/ 28 October 2004

‘Let’s drop the Big One now’

No one likes us, I don’t know why,

We may not be perfect, but heaven knows we try,

All around us, even our old friends put us down,

Let’s drop the Big One, see what happens …

American singer-songwriter Randy Newman’s Political Science offers a clue to that most baffling of enigmas: How can a murderous clown like George W Bush seriously contend for re-election as president of the United States, the world’s richest and most technically advanced nation? After four years of failure on every front?

US presidential elections are supposed to revolve around domestic issues, principally including stewardship of the economy. Yet, since 2001, US manufacturing has entered its deepest and most protracted recession, shedding close to three million jobs.

Bush has presided over a ballooning trade deficit that, at $166-billion, is now the largest ever, both as a share of the economy and in dollar terms. After inheriting a record surplus, his tax cuts for the rich have opened a $413-billion budget shortfall that has broken through a Congress-imposed debt ceiling. In any Third Word country, this would have drawn the International Monetary Fund like a vulture to a stricken buffalo. (Republicans, mind you, style themselves as the party of frugality and small government.)

An important contributor, US debt has been Bush’s Iraq misadventure, undertaken on a false pretext, in defiance of international law and world sentiment, and before United Nations weapons inspectors had finished their work.

Expecting an ecstatic reception from a ”liberated” populace, Bush and his advisers were wrong-footed by guerrilla resistance that has killed more US soldiers than the conventional phase, embroiled Iraqi civilians in unprecedented horrors, fuelled the near-doubling of global oil prices and further radicalised the Islamic world.

Compounding the latter trend has been the blank cheque given to Israeli Prime Minister Ariel Sharon to terro- rise the Palestinians and annex their land. Whatever the short-term gains of Bush’s ”war on terrorism”, the longer-term potential for terrorist violence has been immeasurably heightened.

Writing his satirical song 30 years ago, Newman could not have foreseen Britain would follow the US into an illegal conflict. But a recent survey by 10 of the world’s leading newspapers underlines the extent to which Bush has alienated the US’s ”old friends”: five Britons oppose him for every two in favour, and nearly three-quarters believe the US now wields excessive influence in world affairs. A clear majority in Britain, Australia, Canada, France, Japan, Spain and South Korea rejects the Iraq invasion, feels contempt for Bush and growing hostility to the US.

Unsurprisingly, the strongest support for Bush — by two to one — came from Israel.

We give them money, but are they grateful?

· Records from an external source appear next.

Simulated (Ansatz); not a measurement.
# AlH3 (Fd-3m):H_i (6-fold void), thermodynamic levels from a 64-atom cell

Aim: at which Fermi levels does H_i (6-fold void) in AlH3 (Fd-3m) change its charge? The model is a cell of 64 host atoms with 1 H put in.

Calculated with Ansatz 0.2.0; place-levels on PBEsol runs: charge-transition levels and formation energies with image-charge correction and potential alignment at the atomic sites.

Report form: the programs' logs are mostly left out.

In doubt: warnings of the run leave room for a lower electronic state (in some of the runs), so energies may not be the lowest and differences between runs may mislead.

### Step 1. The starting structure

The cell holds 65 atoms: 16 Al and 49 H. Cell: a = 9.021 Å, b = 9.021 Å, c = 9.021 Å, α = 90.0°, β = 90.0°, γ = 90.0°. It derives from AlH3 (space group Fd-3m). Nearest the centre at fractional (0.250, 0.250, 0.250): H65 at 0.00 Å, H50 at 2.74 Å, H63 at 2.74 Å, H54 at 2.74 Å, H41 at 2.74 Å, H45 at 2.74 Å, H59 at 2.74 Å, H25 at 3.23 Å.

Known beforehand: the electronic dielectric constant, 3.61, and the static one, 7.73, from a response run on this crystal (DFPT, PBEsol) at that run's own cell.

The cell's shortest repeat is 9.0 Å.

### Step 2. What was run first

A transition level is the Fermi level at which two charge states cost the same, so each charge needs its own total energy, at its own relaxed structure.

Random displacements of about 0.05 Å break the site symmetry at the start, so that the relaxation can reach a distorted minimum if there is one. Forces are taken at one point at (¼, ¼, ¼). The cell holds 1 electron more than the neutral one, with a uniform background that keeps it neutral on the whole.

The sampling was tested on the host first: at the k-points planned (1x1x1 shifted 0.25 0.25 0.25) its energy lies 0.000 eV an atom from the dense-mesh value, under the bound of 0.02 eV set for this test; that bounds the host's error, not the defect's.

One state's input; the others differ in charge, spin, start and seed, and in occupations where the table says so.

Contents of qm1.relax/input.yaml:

No they’re spiteful and they’re hateful,

They don’t respect us, so let’s surprise ’em,

Let’s drop the Big One, and pulverise ’em …

Foreign antagonism does not seem to have forced many Americans back on themselves — quite the reverse. The initial response to the global repudiation of the Iraq war, and France’s spearhead role in it, was not self-inquiry but an outraged boycott of French imports.

The Mail & Guardian has received countless pained, uncomprehending Internet messages from Americans about its anti-war stance, some asking whether we are ”jealous of America’s freedom”, others calling for the suspension of US aid to South Africa.

To argue that Bush ”stole” the 2000 election, or that he is simply the servant of US big business, is to misread his genuinely popular support base. Like Reagan, he is that all-American political animal — a right-wing populist.

Dirty industry, the oil business and what president Dwight D Eisenhower called ”the military-industrial complex” may have good reason to back the incumbent. But multinational capital cannot be blamed for the pro-Bush bumper stickers that read: ”Kick their ass and take their gas”.

What is clearly paramount for the roughly 50% of Americans who vote Republican is the bellicose symbolism that has been central to Bush’s campaign. ”I’m a war president; I’ve always got war on my mind,” he told TV reporters. Significantly, his support in the US’s enormous standing army is running at three to one, far higher than the national average.

He knows that post-9/11 what many people want is not national security achieved by diplomatic means, but the catharsis of violent self-assertion against a hostile and contemptuous outside world — and particularly Arab world.

In this perspective, it matters little that Iraq’s Saddam Hussein had no weapons of mass destruction and was marginal to the war on terror. What counted was an overwhelming display of the power of American arms.

For the Republican rank-and-file, John Kerry pushes all the wrong buttons. Despite his war record, vote for the Iraqi invasion and every possible attempt to out-sabre-rattle his opponent, he is too civilised, too cosmopolitan in his imagery.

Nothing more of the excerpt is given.